Thursday, May 15, 2025

Socom Commander Says Taliban Aren’t Counterterrorism Partners in Afghanistan

“I don’t see them as a partner — I’ll just be frank,” Army Gen. Richard D. Clarke, commander of U.S. Special Operations Command, said Friday at the annual Halifax International Security Forum event in Nova Scotia, Canada. “I think we have an interest from the U.S. perspective that the ISIS threat that is in Afghanistan is disrupted, that it can’t roost so that it could actually affect one of our nations. But I wouldn’t, as we look at the Taliban, I don’t think they’re an entity, today, that should be … a counterterrorism partner.”

That doesn’t mean that the U.S. or its allies are without recourse should threats in Afghanistan arise that could harm the U.S. homeland or that of allies, Clarke said. The U.S. and its allies have options they’ve developed over 20 years of war.

“We built up amazing counterterrorism capabilities over the last 20 years,” he said. “Some of those capabilities can still be used in Afghanistan today.”

Clarke said those capabilities involve working with partner Afghans who still remain in Afghanistan and also working with regional allies as well.

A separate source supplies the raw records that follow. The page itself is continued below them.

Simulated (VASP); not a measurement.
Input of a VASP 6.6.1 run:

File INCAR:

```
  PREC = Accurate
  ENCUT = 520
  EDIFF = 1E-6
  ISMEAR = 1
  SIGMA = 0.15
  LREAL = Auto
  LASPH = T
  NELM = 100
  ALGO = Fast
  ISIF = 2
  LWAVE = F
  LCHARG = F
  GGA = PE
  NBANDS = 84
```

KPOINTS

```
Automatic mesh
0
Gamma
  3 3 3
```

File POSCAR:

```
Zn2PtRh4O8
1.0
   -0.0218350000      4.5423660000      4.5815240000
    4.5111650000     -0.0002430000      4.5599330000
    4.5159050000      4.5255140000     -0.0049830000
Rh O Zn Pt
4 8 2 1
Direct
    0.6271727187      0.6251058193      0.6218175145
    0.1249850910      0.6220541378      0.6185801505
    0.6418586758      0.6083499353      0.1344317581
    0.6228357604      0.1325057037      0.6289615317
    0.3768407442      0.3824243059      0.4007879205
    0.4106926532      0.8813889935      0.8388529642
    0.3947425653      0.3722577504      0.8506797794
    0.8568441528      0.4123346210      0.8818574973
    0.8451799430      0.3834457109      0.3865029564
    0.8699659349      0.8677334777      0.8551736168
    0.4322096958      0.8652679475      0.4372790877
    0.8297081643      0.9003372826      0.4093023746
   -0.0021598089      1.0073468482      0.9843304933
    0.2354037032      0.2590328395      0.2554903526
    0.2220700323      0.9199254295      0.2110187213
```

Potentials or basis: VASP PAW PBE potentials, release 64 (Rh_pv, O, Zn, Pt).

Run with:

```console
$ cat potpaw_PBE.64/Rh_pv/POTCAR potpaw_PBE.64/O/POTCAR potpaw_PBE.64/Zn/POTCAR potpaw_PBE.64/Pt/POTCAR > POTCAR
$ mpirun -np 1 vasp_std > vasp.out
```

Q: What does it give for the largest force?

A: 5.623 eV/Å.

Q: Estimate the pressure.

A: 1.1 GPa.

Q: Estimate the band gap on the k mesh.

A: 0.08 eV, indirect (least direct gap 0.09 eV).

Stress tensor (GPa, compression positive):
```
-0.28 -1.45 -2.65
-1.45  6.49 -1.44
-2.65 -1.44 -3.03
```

There are also embassies in Afghanistan that have insight into what’s going on, and there are other intelligence assets that the U.S. can rely on as well.

“The most important thing for us in Afghanistan is to ensure we understand the intel picture of where [the] ISIS-K that exists there today actually is, and if it becomes such a threat that it could come back to the United States or could come to one of our allies and partners — we’ve built up capability,” he said. “We can go to where the enemy is. We’ve proven that time and time again with the counterterrorism forces that all of us have built up.”

The U.S. has said that it retains over-the-horizon capabilities that can be used in Afghanistan, even if it doesn’t have a presence on the ground. Clarke said it’ll be tough, but not impossible, for the U.S. military to accomplish the things it might be asked to do without boots on the ground.

“It’s going to be harder. Anytime you have physical presence on the ground, it stimulates the enemy forces — you see and sense, you’re with partner forces,” he said. “It is going to be harder. However … the unique capabilities that we’ve built with airborne unmanned aerial vehicles, presence with Afghan partners, the ability to talk with them and continue to work with allies — it’s going to be what we’re going to continue to do. While hard, we’ve done hard, and we can do hard, and we’re going to continue to persist.”

Clarke also said the special operations community has realized that it can’t always be the answer — that others are capable and must also be part of solutions. This is different, he said, than the way special operations were used immediately following 9/11.

“At a certain point after 9/11 — if any group raised their hand and said ‘I’m part of al-Qaida,’ or … ‘I’m part of ISIS,’ we generally would send special operations teams to that location to try to disrupt or defeat, and found that that’s not a sustainable approach,” he said, adding that the special operations community must now prioritize where it responds.

Now, he said, it’s important to work more closely with other capable communities to see who is best able to respond.

“What we have to do is work with allies, and particularly indigenous partners from that region, to actually defeat that threat and try to contain it inside their borders, so that it doesn’t, in fact, grow,” he said. “So, we have gone to a more sustainable approach to the counter-VEO approach.”

The answer doesn’t always need to be a kinetic response either, Clarke said.

“It doesn’t always have to be the warhead on the forehead to defeat this, but really, it has to be an entire government approach, and it has to be … ensuring allies and those partner nations are capable to [meet] the threat.”